In general, exemptions are authorized mainly to avoid unnecessary or duplicative regulation and to allow certain small and limited commodity pools, operated by family members or run as informal clubs, greater relief from the disclosure, reporting and record-keeping requirements. In particular, the rules exempt CPOs with all of the following characteristics from registration: those who receive no compensation other than for administrative expenses; operate only one pool; do not otherwise fall under the registration requirement; are not affiliated with any person who is required to be registered with the CFTC; and do not engage in advertising the commodity pool. An exemption also applies to CPOs who operate pools with 15 or fewer participants each and whose aggregate gross capital contribution is less than $200,000.
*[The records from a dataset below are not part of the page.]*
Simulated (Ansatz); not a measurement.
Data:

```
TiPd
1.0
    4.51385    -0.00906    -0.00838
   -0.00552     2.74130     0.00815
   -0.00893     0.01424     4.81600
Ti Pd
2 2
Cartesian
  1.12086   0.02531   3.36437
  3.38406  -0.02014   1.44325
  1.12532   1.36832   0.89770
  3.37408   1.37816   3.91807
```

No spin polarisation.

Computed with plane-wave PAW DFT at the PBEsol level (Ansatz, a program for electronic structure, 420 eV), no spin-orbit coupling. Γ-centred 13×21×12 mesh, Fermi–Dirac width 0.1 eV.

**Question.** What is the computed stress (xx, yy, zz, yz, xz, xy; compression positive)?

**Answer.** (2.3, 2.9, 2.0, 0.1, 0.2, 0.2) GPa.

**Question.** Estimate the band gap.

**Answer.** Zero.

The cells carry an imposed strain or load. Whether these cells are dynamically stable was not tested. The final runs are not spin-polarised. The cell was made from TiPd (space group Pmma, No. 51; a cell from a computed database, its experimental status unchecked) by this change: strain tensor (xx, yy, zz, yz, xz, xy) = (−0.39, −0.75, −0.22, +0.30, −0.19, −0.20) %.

While most operators of hedge funds engaged in futures transactions are likely to be registered with the CFTC, relief from certain disclosure, reporting, and record-keeping requirements is granted if a commodity pool’s futures activities are limited in nature or because of the sophisticated nature and the magnitude of financial resources needed to be a participant. Disclosure, reporting, and record-keeping requirements are weaker for pools that (1) fall under the Securities Act of 1933 or an exemption from it; (2) are mainly involved in trading securities; (3) commit less than 10 percent of their assets to taking positions in commodity futures and options; and (4) trade commodity interests solely incidentally to the pool’s securities business. Similar relief is provided to pools that are offered to sophisticated investors, defined legally as qualified eligible participants (or QEPs). CFTC rules classify QEPs generally into three categories: (1) registered commodity and securities professionals; (2) accredited investors as defined in the Securities Act of 1933 with investments in securities and derivatives of $2,000,000; and (3) business entities in which all owners/participants are QEPs.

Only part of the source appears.